Figure 3: Positioning risk neutral to our benchmark
Current Positioning for High-net-worth portfolios with private markets*
Data as of January 31, 2025. Positioning reflects our monthly tactical asset allocation (TAA) versus the long-term strategic asset allocation (SAA) benchmark. For an overview of our asset allocation strategies, please see the disclosures.
*Private markets are only available to investors that meet Securities and Exchange Commission standards and are qualified and accredited. We recommend a strategic allocation to private markets we do not tactically adjust this asset class.
[1] Source: U.S. Census Bureau, Wilmington Trust
[2] Source: Bloomberg, as of February 3, 2025.
[3] Source: Bloomberg, as of February 3, 2025.
[4] As of February 3, 2025.
Disclosures
Facts and views presented in this report have not been reviewed by, and may not reflect information known to, professionals in other business areas of Wilmington Trust or M&T Bank who may provide or seek to provide financial services to entities referred to in this report. M&T Bank and Wilmington Trust have established information barriers between their various business groups. As a result, M&T Bank and Wilmington Trust do not disclose certain client relationships with, or compensation received from, such entities in their reports.
The information on Wilmington Wire has been obtained from sources believed to be reliable, but its accuracy and completeness are not guaranteed. The opinions, estimates, and projections constitute the judgment of Wilmington Trust and are subject to change without notice. This commentary is for informational purposes only and is not intended as an offer or solicitation for the sale of any financial product or service or a recommendation or determination that any investment strategy is suitable for a specific investor. Investors should seek financial advice regarding the suitability of any investment strategy based on the investor’s objectives, financial situation, and particular needs. Diversification does not ensure a profit or guarantee against a loss. There is no assurance that any investment strategy will succeed.
Past performance cannot guarantee future results. Investing involves risk and you may incur a profit or a loss.
Indexes are not available for direct investment. Investment in a security or strategy designed to replicate the performance of an index will incur expenses such as management fees and transaction costs which will reduce returns.
CFA® Institute marks are trademarks owned by the Chartered Financial Analyst® Institute.

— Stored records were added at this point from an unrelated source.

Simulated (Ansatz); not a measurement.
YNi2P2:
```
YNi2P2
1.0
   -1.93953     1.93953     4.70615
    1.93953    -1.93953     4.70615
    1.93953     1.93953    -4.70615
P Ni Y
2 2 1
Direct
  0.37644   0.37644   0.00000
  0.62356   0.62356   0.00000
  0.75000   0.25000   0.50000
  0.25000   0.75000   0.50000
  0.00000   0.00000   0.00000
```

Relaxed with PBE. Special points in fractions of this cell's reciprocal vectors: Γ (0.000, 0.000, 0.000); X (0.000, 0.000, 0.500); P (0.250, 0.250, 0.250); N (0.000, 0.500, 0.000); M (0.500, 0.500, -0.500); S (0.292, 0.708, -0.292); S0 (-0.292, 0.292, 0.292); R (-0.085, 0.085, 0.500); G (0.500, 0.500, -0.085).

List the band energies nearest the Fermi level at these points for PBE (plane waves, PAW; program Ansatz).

There is no guarantee that integrating environmental, social, or governance (ESG) analysis will provide improved risk-adjusted returns over any specific time period. The evaluation of ESG factors will affect the strategy’s exposure to certain issuers, industries, sectors, regions, and countries and may impact the relative financial performance of the strategy depending on whether such investments are in or out of favor.
Any investment products discussed in this commentary are not insured by the FDIC or any other governmental agency, are not deposits of or other obligations of or guaranteed by M&T Bank, Wilmington Trust, or any other bank or entity, and are subject to risks, including a possible loss of the principal amount invested.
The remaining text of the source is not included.